Multi arch deviceRTL status

Hello OpenMP dev and AOMP team,

It’s been a little while since sending an update on deviceRTL changes and we’ve just passed having 50% of the code available under common. Therefore, here is the state of play as I see it.

Design premise:

  • Provide a single interface.h file declaring everything in the deviceRTL library

  • Write a thin abstraction layer over synchronisation, atomics, architecture specific functions. This exists as target_impl.h, implemented for nvptx and amdgcn

  • Provide source under common/, written in terms of said abstraction, which can optionally be used by targets

  • Functions that are not drawn from common/ are implemented under target/

  • Provide a test suite written against interface.h

Status:

  • Interface implemented, looks OK. May want to reconsider how constants are shared with the compiler

  • Abstraction layer sufficient for most of the existing code. Needs an atomic wrapper, some refactoring

  • About half the sloc are under common. All used by nvptx, all will be used by amdgcn once atomics are wrapped

  • Some functions still missing from amdgcn in tree, all available in AOMP. WIP

  • Test suite is vapourware. I have undocumented plans

Next steps:

  • Rename files that don’t contain any cuda to use .cpp suffix

  • Fill in last gaps in target_impl

  • Build the testing infra

End goal:

  • Demonstrably correct (unit tested!) openmp device runtime library

  • Running on various nvptx and amdgcn gpus with minimal compiler complexity. Now is a great time to join in as a third accelerator vendor

  • Support for combining generic implementations under common with target specialised versions

Thanks all,

Jon

I said it before but I say it again, thanks for your work on this!

Without this rewrite we could not (reasonably) develop, maintain, and
test our runtime library for more than 1 target. With it, I'm hopeful :wink:

The situation looks good already but I was hoping we get AMD support up
and running before we fork of clang 10. So this part, and the TRegion
part, need to get done this year (almost). Do you think that is feasible
(for the AMD runtime and plugin)? (I'll ressurect TRegions, rebase them
and move them into the OMPIRBuilder, so it will be mostly a question of
fast reviews on that part.)

Hey,

The amdgcn deviceRTL needs a shim around atomics and a copy of libcall.cu to be broadly functional. That seems minor.

There’s some refactoring work going on in the aomp branch to reduce the libraries it depends on. The nvptx/cuda openmp needs an entire second toolchain installed. I don’t want that to be true for amdgcn as well.

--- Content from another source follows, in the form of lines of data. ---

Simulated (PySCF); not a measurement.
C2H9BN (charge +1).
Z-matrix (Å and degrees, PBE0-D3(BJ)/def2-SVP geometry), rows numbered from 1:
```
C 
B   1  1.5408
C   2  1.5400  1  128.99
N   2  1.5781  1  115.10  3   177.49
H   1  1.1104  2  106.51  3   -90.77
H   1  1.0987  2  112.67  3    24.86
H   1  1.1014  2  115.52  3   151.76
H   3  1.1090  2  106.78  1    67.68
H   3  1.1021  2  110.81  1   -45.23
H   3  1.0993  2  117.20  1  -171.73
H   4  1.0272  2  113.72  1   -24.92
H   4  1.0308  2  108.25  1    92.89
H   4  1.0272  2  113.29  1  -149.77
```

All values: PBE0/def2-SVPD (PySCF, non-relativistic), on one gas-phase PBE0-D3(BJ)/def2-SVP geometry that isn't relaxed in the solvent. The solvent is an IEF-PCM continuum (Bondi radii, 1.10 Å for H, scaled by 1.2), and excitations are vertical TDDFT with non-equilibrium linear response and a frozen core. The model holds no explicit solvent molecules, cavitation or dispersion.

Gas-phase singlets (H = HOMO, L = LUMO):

The hsa plugin is about 1200 lines total, already working, with a few outstanding todos and stylistic improvements available. Ron is looking at the todos at present. I’d be equally happy to iterate on that in tree - it’s not really code that can be used for other architectures so making it beautiful isn’t strictly necessary. It may also get reimplemented in terms of a different underlying API at some point next year.

Aside from that… it’s down to the clang/llvm support, and how much customisation it takes to target nvptx & amdgcn from the same code path. Hopefully the differences largely lie in the runtime. I need to pull down a copy of your patches and see what needs to be tweaked to get a second gpu target working.

Getting support in prior to the clang fork would make me happy. Up for working pretty long days to hit that. After the Christmas party tomorrow at least :slight_smile:

One hazard - the runtime makes use of function pointers, which the llvm amdgcn back end (i.e. llc) doesn’t support. We inline very aggressively so that mostly works out anyway, but there are a couple of places that route the function pointer through memory (reduction iirc), and the aomp work around for that is not pretty. I’m looking for better options.

Thanks!

Jon

The amdgcn deviceRTL needs a shim around atomics and a copy of libcall.cu
to be broadly functional. That seems minor.

Minor, agreed. With the "copy" part only if copy means you split it into
common and target code and call target code through target_impl.h from
the common code :wink:

There's some refactoring work going on in the aomp branch to reduce the
libraries it depends on. The nvptx/cuda openmp needs an entire second
toolchain installed. I don't want that to be true for amdgcn as well.

Sounds good, though that is a secondary goal (IMHO). If we get support
up and running people will install another toolchain :wink:

The hsa plugin is about 1200 lines total, already working, with a few
outstanding todos and stylistic improvements available. Ron is looking at
the todos at present. I'd be equally happy to iterate on that in tree -
it's not really code that can be used for other architectures so making it
beautiful isn't strictly necessary. It may also get reimplemented in terms
of a different underlying API at some point next year.

That sounds fair. Reusing plugin code was never a top priority.

Aside from that... it's down to the clang/llvm support, and how much
customisation it takes to target nvptx & amdgcn from the same code path.
Hopefully the differences largely lie in the runtime. I need to pull down a
copy of your patches and see what needs to be tweaked to get a second gpu
target working.

I will try to put a rebase of TRegion IRBuilder stuff on phab tomorrow.
We can start with unit tests to trigger it. The runtime patches should
apply but the interface is not "up to date".

Getting support in prior to the clang fork would make me happy. Up for
working pretty long days to hit that. After the Christmas party tomorrow at
least :slight_smile:

Same here, though no Christmas party :wink:

One hazard - the runtime makes use of function pointers, which the llvm
amdgcn back end (i.e. llc) doesn't support. We inline very aggressively so
that mostly works out anyway, but there are a couple of places that route
the function pointer through memory (reduction iirc), and the aomp work
around for that is not pretty. I'm looking for better options.

The better option are TRegion reductions that never made it to Phab.
Function pointers will stay for some things but we won't need to store
them making constant propagation and inlining easy. Let's talk about
that later though.